Wednesday, 24 March 2010

Villagers want to build within Angkor park


via CAAI News Media

Wednesday, 24 March 2010 15:03 Mom Kunthear and Chrann Chamroeun

EIGHT representatives of more than 3,000 families in Siem Reap province’s Angkor Thom district arrived in Phnom Penh on Tuesday, hoping to call on Prime Minister Hun Sen and the National Assembly to allow them to build new houses within the Angkor temple park.

Koeun Keup, 28, a village representative, said the Apsara Authority, which maintains and administers the ancient temples, has prevented seven villages in Angkor Thom district from constructing new houses.

“The Apsara Authority officials don’t allow us to build more houses in the villages, and they told us that if we want to ... build new houses, we should go and build outside our village,” he said.

He said that the affected villagers had collected thumbprints and planned to present them with a written request to Hun Sen to resolve their problems.

“We don’t need more land, but we just want to have the right to build new houses on our land,” he said.

Koeun Keup said that Apsara Authority officials visit the village every month and pull down any new buildings that have been put up.

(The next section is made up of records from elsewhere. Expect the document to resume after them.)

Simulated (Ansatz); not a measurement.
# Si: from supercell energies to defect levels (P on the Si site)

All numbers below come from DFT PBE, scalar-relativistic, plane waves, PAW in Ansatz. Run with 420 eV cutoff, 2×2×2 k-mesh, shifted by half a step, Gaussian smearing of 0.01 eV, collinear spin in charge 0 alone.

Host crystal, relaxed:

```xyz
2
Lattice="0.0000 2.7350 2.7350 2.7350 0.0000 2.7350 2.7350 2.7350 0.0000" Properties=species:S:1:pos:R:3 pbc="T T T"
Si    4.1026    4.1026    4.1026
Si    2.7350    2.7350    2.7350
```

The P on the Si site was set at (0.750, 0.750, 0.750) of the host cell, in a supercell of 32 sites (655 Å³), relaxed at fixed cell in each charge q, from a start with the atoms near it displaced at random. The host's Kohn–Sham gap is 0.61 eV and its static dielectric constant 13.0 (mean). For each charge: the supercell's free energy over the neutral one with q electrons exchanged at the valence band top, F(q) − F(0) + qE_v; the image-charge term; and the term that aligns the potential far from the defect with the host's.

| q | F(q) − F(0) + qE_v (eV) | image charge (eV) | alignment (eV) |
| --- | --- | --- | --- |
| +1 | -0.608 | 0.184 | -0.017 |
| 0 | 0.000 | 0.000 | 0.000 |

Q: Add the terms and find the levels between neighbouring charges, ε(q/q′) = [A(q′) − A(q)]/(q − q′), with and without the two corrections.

Eng Pis, deputy chief of the district’s Samrong commune, said that villagers wanted to build new houses when young couples start new families and leave their parents’ homes.

Soeung Kong, deputy director general of the authority, said that the rules were in place in order to protect the integrity of the ruins. He added that an influx of residents could “severely impact the beauty” of the UNESCO World Heritage site.

“The Apsara Authority is not the decision maker, but just applying the 1994 laws governing the Angkor Wat temple site and the preservation of the World Heritage site, which relates to the protection of beauty around the temple,” he said.

He said that when the laws were passed, around 20,000 people lived in the area, but that a boom in land prices elsewhere since 2000 had created incentives for people to move there. Around 100,000 people now live in the vicinity of the temples, he said.